Personally I think VSCode is a pretty weak IDE in a lot of ways. Half of the suggestions are more like "guesses" without any real context-aware processing happening. It's performance in automated refactoring or automatically detecting/fixing stuff like import errors is highly language dependent and poor quality for many (esp dynamic languages).

I've used many text editors and IDEs. Textmate 1 was the first I truly fell in love with, and over the years heavily used Textmate 2, Sublime, Atom, and VSCode. Spent a solid 6 months with SpaceMacs (look it up if you want to hurt your brain) but wasn't for me.

I started using IntelliJ at work for a single feature (the diff tool) and eventually switched over entirely to Jetbrains. WebStorm is by far the best web programming IDE I've used (react support is insane, w/ 0 time spent configuring it). I've used a few others (Ryder, CLIon) but IntelliJ is the work horse that gets it done for me.

I sometimes go try out VSCode again or other IDEs. They're fun and shiny for a day or two until the minor annoying issues pile up and the lack of depth in the features / code introspection becomes more obvious. Then back to IntelliJ.

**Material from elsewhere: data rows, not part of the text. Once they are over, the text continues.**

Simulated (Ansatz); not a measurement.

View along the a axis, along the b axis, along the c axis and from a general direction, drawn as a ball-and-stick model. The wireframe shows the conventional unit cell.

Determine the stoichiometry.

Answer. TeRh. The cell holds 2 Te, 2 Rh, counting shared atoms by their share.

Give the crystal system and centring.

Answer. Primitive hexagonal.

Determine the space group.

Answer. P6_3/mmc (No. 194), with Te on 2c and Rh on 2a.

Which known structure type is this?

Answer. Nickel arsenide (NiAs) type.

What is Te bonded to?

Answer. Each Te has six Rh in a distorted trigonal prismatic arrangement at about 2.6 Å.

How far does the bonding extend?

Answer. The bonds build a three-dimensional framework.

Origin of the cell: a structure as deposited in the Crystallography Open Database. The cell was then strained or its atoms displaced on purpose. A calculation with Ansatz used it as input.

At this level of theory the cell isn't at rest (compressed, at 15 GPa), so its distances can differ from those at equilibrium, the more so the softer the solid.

I usually pirate most tools until they've demonstrated substantial value for me, and really hate subscriptions. But Jetbrains entire suite with the "returning customer" discount is like $150/year. And I got the discount on the entire suite because I had paid for Webstorm in the past, which seems really customer friendly. Really not trying to ride their dick or anything, I just feel like they really save me time and mental effort which is my most valuable resource these days.